It is also worth noting that if the experimental data is too noisy to reliably extract an S-matrix, it could still be used to benchmark theoretical models as a signal could be simulated using the S-matrix obtained from the calculation and compared to the experimental data, mirroring an approach used previously when studying rotationally inelastic scattering31 where it was not possible to do the two different measurements28 that are required to extract a unique scattering-matrix. If the measured and simulated signals disagree the result would suggest the model is not correct, and if the two agree it would lend support that the model could be correct, although it is unlikely to provide definitive proof of the accuracy as many signals could agree with the measurement within the error bars of the data.

To conclude this section, a comparison of the results obtained by fitting data using the method described above in which the transmission probabilities of the molecules through the second hexapole depends on their mI, mJ state in the first hexapole (which will be described in the following as the new model), and the method of having independent hexapole probabilities characterising the transmission probabilities through the first and second arm of the machine used in previous studies28,32 (referred to as the old model) is presented. Recently published data taken for the specular scattering of H2 from Cu(511) at different surface temperatures29 will be used as an example, where the analysis in that work was performed using the new model. Fig. 7 presents the fits obtained to the measurement (black line) using the new model (red dashed line) and the old model (blue dotted line) for a B1 scan at B2 = 0 gauss metre (top row) and a B1 scan at B2 = 11.2 gauss metre (second row) for a surface temperature of 200 K, with the equivalent data measured at a surface temperature of 550 K being shown in the third and fourth rows. The left column presents all the data, whereas the right column shows a magnification of the central oscillation. The fits to the data in both cases are very good, but as can be seen the fit to the data using the new model tends to be slightly better than that of using the old model. In ref. 29 it was concluded that the rotational selectivity and rotational polarisation (see eqn (7) and (8) in ref. 29 for the definition of these quantities) decreased as the surface temperature increased. Table 2 presents the values of these parameters at the two surface temperatures obtained from the fits to the measured data using the two different hexapole probability models. As can be seen, the trends in the rotational selectivity and rotational polarisation are the same regardless of which model is used to describe the hexapole probabilities when analysing the data, i.e., both decrease as the surface temperature is increased, meaning had the old model been used it would not have affected the conclusions of that work.

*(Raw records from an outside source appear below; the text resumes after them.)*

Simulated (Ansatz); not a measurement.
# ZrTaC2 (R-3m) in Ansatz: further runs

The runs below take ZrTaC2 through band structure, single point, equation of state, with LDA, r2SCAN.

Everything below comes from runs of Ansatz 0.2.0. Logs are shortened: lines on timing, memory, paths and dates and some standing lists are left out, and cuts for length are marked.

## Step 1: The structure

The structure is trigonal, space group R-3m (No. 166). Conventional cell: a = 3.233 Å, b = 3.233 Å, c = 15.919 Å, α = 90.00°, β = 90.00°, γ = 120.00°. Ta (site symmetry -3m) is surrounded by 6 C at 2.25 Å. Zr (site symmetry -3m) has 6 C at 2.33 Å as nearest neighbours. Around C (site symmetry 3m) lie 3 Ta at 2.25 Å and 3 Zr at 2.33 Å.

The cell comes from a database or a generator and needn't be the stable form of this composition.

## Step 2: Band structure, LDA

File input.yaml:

image file: d4cp01785d-f7.tif
Fig. 7 Fits to the measured oscillation curves (black) for the specular scattering of H2 from Cu(511) obtained using the new model for the hexapole probabilities (red dashed line) and old model (blue dotted line) at a surface temperature of 200 K for B2 = 0 gauss metre (top row) and B2 = 11.2 gauss metre (second row), and at a surface temperature of 550 K for B2 = 0 gauss metre (third row) and B2 = 11.2 gauss metre (fourth row). The right column is a magnification of the central part of the signal presented in the left column.
Table 2 The rotational selectivity and rotational polarisation obtained using the old model and the new model presented here for the hexapole probabilities for the specular scattering of H2 from a Cu(511) surface at a temperature of 200 K and 550 K. The results for the new model are taken from ref. 29
Model Surface temperature = 200 K Surface temperature = 550 K
Selectivity Polarisation Selectivity Polarisation
Old model 0.48 0.62 0.29 0.43
New model29 0.49 0.56 0.35 0.39


Magnetic field profiles

To calculate an MMI signal accurately, it is also necessary to have characterised the magnetic field profile of the beamline through which the coherent evolution of the mI, mJ states are calculated using the Ramsey Hamiltonian.35 Measurements of the magnetic field profile have been performed39 and the results are presented in the top and bottom panels of Fig. 8 for the first and second arm of the beamline respectively, where solid lines correspond to positive magnetic field values and dashed lines to negative magnetic field values, with the grey vertical dashed line showing the position of the surface in each profile. The profiles consist of dipole fields that define the quantisation axes for the initial (along Z, black line, top panel) and final (along −Z′, dashed black line, bottom panel) state selection, and solenoid fields which cause the coherent evolution of the wavefunction before (B1, along −X, dashed blue line, top panel) and after (B2, along −X′, dashed blue line, bottom panel) scattering from the surface. Additionally, there are small fields which are directed along X at the end of the first dipole field (XD1, red line, top panel) and at the entrance of the scattering chamber (R1, green line, top panel), and directed along −X′ at the exit of the scattering chamber (R2, dashed green line, bottom panel) and at the start of the second dipole (XD2, dashed red line, bottom panel). R1 and R2 will be referred to as residual fields, and XD1, XD2, R1 and R2 will be referred to collectively as non-ideal fields.
image file: d4cp01785d-f8.tif
Fig. 8 Measured magnetic field profile for the first arm (top panel) and second arm (bottom panel) of the MMI beamline showing the positions of the dipole fields which define the quantisation axes (black), the (tuneable) solenoid fields (blue), the residual fields (green) and the X (X′) components of the dipole fields (red). Solid lines correspond to positive magnetic fields, and dashed lines to negative magnetic fields (note the log scale used for the y-axis).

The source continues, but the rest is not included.